Home   :   Other Stuff   :   xUML in Second Life   :   Ping Sending State

The Ping Sending State Actions

The generated event is placed in the receiving Ping instance's “newPing” (strictly speaking this handle is out of scope here) Event Pool.   It lies ready in the pool to be consumed by the State Machine when free, which is, in this case, immediately.

The absorption of the event causes the State Machine to "move" from the “Activate” state to the Sending state.  Notice that there is another "go" transition in this State Machine.  This has no bearing on the current situation since we are only interested in transitions coming out of the current state which is "Activate".

Once in the new "Sending" state it progresses though the state actions.  The first state action statement is:

this.count = this.count + 1

This reads the newPing's fact called “count”, increments it by one then writes it back to the fact “count”.  This allows us to keep a record of the number of times the model has progressed through the "Sending" state. 

Next, we find which instance of Pong is related to this (newPing) instance:

myPong = this -> R1

This statement navigates the association to establish the value of the handle called myPong.  The link between the two instances was formed earlier in the Initialisation Segment.

A test to see if the handle returned from the navigation is valid is next:

if myPong != UNDEFINED then

Which is superfluous in this situation as the Association is actually 1:1 and not conditional in any way.  We then test to see if the demonstration has gone on for long enough:

if this.count > 3 then

On this first iteration, count has the value of one at this point causing the:

else

Part of the if statement to execute.  Here the actions are to generate a "go" signal to the associated Pong instance called myPong:

generate POG1:go() to myPong

This signal appears momentarily in the myPong instance's Event Pool.  The second action is to generate a self directed “wait” signal.  Self directed signals take priority over signals from other State Machines and so are never placed in the Event Pool:

generate PIG2:wait() to this

The reason for the above statement is to make the State Machine "move" to the "Waiting" state after the "Sending" state completes and goes dormant.

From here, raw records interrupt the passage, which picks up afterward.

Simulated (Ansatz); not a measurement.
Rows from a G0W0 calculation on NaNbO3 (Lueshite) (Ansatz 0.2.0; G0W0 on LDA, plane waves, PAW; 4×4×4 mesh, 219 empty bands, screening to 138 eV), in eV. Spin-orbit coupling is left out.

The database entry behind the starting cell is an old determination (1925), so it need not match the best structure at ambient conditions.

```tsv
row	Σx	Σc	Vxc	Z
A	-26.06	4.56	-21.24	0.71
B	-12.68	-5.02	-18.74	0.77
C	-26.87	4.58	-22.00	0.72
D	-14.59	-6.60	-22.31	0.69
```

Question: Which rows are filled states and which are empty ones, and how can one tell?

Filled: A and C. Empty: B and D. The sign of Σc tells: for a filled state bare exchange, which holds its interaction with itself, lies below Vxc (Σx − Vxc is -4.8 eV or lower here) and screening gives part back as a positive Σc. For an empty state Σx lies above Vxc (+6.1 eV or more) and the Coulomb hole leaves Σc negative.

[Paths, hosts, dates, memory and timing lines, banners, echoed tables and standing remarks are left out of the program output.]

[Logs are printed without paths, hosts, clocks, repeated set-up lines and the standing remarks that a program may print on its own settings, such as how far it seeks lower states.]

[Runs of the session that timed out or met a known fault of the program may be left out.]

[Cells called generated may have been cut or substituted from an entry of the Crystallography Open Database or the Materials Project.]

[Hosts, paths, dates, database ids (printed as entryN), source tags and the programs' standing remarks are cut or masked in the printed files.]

The final action is to display a message via a Domain Operation indicating we have successfully sent the signal to myPong:

[] = PP1::outputString["PING_PINGED"]

Once invoked, the Domain Operation appears, displays the message to the user and then disappears.

Finally for this state, both if statements are terminated:

    endif

endif

After the ”Sending” state has completed for the first time, the self directed signal produced earlier has primed the transition to the “Waiting” state.  This is now acted upon and the State Machine changes state.

Notice that there is an event waiting in the Event Pool that has already being sent by the instance in the Pong class.  Now having arrived in the “Waiting” state the State Machine is ready to consume it.

This causes the “Sending” state to be re-entered.  This cycle of sending an event to the Pong instance and receiving one back is repeated a number of times.

When entered for the fourth time the result of the test:

if this.count > 3 then

Becomes true and the “then” part of the if statement is executed.  Here the actions are to generate a “die” signal to self and another to the myPong instance:

generate POG3:die() to myPong

generate PIG3:die() to this

The self directed “die” signal causes a transition to the “Terminated” state where a completion message is displayed.  The state then becomes dormant and the State Machine becomes exhausted.